The Mi’kmaq First Nation community of Millbrook, Nova Scotia, have been fighting to reclaim a 19th century embroidered robe, also known as a regalia, for over a decade from a museum in Melbourne, Australia.

“The museum has been trying to get back this robe from Australia prior to my employment but with no avail” said Heather Stevens, the operations supervisor & senior heritage interpreter at Millbrook.

Within the last year, Stevens and Bill Casey, a Nova Scotia liberal MP, have been working together to create a private member's bill; Bill C-391.1. This bill is being put together to help other First Nations heritage centers, museums and communities with the support of getting their history back from other museums throughout North America and all over the world. This bill was constructed when MP Bill Casey visited the Millbrook Heritage Center a little over a year ago and saw the picture of the robe.

“When it comes to any other organization across Canada we don’t have any association with any of them, not even the Canadian Museum of History”

“ I actually don’t like the way that they promote the Mi’kmaq people in the museum… the only thing that they really represented for Mi’kmaq were a couple of beaded poppies and a beaded lighter… So that was just a little insulting, especially as a Mi’kmaq person … They do have a 13,000 year old artifact there but it is not even on display.” said Gloade.

Along with the demand for repatriation, also comes the claims that museums provide misinformed retellings of Indigenous cultural narratives as well as misuse their cultural artifact in museum exhibits.

Carmen Robertson, a curator and Canada’s research chair in North American Art and Material Culture in the Faculty of Arts and Social Sciences at Carleton University, believes that working with Indigenous communities to create exhibitions is the key to avoiding these mis-steps in museum curation.

“If you have a non-Indigenous curator who doesn’t understand where that artists work is coming from, you’re really only scratching the surface. Or in worst case scenarios, you’re getting stereotypical tropes… also collecting work in public institutions often means that work sits in vaults and it’s not often seen by the general public” said Robertson.

Someone who can personally attest to this method of curating Indigenous art and artifacts is the Canada Science and Technology Museum’s Indigenous collections expert and curator, Cédric Brosseau.

Brosseau worked with the Huron-Wendat First Nations of Wendake, Quebec, to develop a snowshoe exhibit showcasing the evolution of snowshoes, from the traditional First nations to now, for the redevelopment of the museum in November of 2017.

“For me, the first thing that was important was to have good communication with the community itself, so that they knew what we were doing. They knew our approachand they felt respected and listened to... we worked with the community and asked them if they would be okay with us acquiring these artifacts…we actually purchased them from the community” said Brosseau.

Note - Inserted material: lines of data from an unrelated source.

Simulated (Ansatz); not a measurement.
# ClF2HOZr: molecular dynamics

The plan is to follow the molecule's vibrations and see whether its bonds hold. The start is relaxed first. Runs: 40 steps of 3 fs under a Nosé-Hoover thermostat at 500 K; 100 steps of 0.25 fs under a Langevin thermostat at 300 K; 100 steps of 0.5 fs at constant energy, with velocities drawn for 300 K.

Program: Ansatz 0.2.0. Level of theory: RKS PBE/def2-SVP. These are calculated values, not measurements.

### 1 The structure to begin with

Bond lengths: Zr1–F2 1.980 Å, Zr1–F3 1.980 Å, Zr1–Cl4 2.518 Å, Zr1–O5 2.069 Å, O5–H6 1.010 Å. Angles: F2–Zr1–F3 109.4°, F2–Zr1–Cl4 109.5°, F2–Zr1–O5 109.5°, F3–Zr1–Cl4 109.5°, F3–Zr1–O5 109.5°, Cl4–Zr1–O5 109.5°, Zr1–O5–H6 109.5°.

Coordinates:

Brosseau worked closely with the Huron-Wendat Museum, a national heritage institution of the Wendat people, and its curators to research the community’s history and to pursue accurate information regarding the snowshoe artifacts, while developing the content that would be displayed in the museum.

However, this is not always the case when it comes to the acquisition of Indigenous artifacts. In fact, some heritage centers are still fighting for ownership of their own communities’ artifacts from these prestigious museums in their own neighborhoods.

This happens to be the case for the Millbrook Heritage Center in Nova Scotia. “Anything that is technically ours should be ours, the artifacts that are actually at the Heritage Center are technically on permanent loan from the Nova Scotia museum. “So, they can come in and basically take everything that we have, for no good reason and basically do what they want with it.” said Gloade.

The Millbrook Heritage Center has been loaning artifacts from the Nova Scotia museum for almost 15 years, even before their actual opening in 2006.

Gloade added “The theory about history is... nobody really hates history, they hate their own history. So what they do is try to take stuff that is not theirs and hide it so it's basically segregation, they’re segregating sacred sights, sacred artifacts that mean a lot to our people.”

However, many advocates of reconciliation and the reclaiming of Indigenous cultural heritage feel that there are concrete solutions to the issue of repatriation that involve mobility and funding from government.

“The envelope for funding for cultural centers like ours has not grown in probably 30 years. There’s been no new cultural centers built, so if you’re talking about an actual reconciliation, I think that needs to be looked at. How can we create better capacity within Indigenous communities that would create sustainable jobs and create opportunity for them to present and preserve their culture?” said Naomi Johnson, artistic director at the Woodland Cultural Centre in Brantford, ON.

Many self-proclaimed allies of the global repatriation movement, like Carmen Robertson, also claim that the art and museum industry have already made a lot of progress and have come a long way from the ‘80s and ‘90s, a time where museums did not seek or consult Indigenous curators at all.

“Institutions are starting to understand that they’re not just this privileged expertise anymore, they need to share that knowledge and to understand that others have potentially more knowledge than they do… with Indigenous curators, especially Indigenous curators from the same communities as the artists who are making the work, they have a much deeper understanding of that work” said Robertson.